On media

ROSES & THORNS - Alejandro R. Roces -

A responsible media, cognizant of their duties and diligent in their conduct is one of the pillars of a free society. The fourth estate should act as the conscience of a nation and a check to self-interest, in government and civil society alike. In short, the press acts as a safety valve.

We have always maintained that the only true freedom any individual or institution has is the freedom to do good. Freedom of the press is meaningless if it is going to be abused or misused. We must raise the journalistic standards of the country. That should be the main task of each and every newspaperman. The ultimate test of any journalist is whether he was a credit to his profession or not. Since 1987, 140 journalists have been killed; 103 over the last nine years. Solving the recent cases is imperative. What is also important is the values that the journalists extolled. What were those values? That is what they should be remembered for.

One of the major reforms wished by the Propagandists of the 19th century was a free press; a press free to express the interests of the people and to responsibly act free from government censorship. Graciano Lopez Jaena wrote in his article La logica en Filipinas, which enumerated the various ills of the Philippines: “Let the censorship of the press be suppressed, and we will see how many ills, how many irregularities, how much immorality will be brought to light.” For Jose Rizal, so important did he consider the freedom of the press, that he paired it with representation in the Cortes as a necessary reform, else revolution become an option. Both reforms give voice to the people. He further warned: “Someone will answer that in colonies with a free press, the prestige of the rulers, that prop of false governments, will be greatly imperiled. We answer that the prestige of the nation is not by abetting and concealing abuses, but by rebuking and punishing them...” Today, we say we have a free press. Yet, we consider that self-censorship through envelopmental journalism exists; how prevalent remains to be studied. Water Lippman said: “Cronyism is the death of journalism.” In addition, the culture of impunity that has been allowed to flourish, best exemplified through the prevalence of extrajudicial killings, acts as another form of censorship.

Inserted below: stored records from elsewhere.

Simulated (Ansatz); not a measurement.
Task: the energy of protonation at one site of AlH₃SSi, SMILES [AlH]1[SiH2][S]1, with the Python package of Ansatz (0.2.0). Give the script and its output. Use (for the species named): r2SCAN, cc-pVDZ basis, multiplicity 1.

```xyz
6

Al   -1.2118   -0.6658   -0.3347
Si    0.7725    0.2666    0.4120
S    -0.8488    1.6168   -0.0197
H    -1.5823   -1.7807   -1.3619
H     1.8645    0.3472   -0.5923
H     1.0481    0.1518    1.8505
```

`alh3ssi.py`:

We have been writing a column for almost 60 years now. In the field of journalism we have learned a few things; chief among them is that a newspaper is a reflection of the publisher. We have been very fortunate with who we have worked with. Back in 1969 we wrote: “It is the publisher who chooses his editor, his columnists, his reporters, and deskmen. And in the ultimate analysis, a newspaper is a reflection of the mentality of the publisher….The publisher sets the policy of a newspaper.” We continued: “We sincerely believe that any major change in this country will have to begin with a major change in the newspaper world. Politics has always been a dirty business. But journalism need not be so. A journalist has to deal with politicians and politics as we said earlier is a very dirty affair. Admittedly, it is very difficult to work in a gutter and not be soiled. But it is one thing to work in a gutter in order to clean it and another to work in a gutter and add to it.”

The press could be one of the main pillars of a free society. And if it is a truly great press, it will be more than just a pillar. It will be a beacon light that could show this nation the true path to greatness. To do so, the government must create an atmosphere where a free press can flourish. And the press must also evaluate their own house, and remember their responsibilities as well.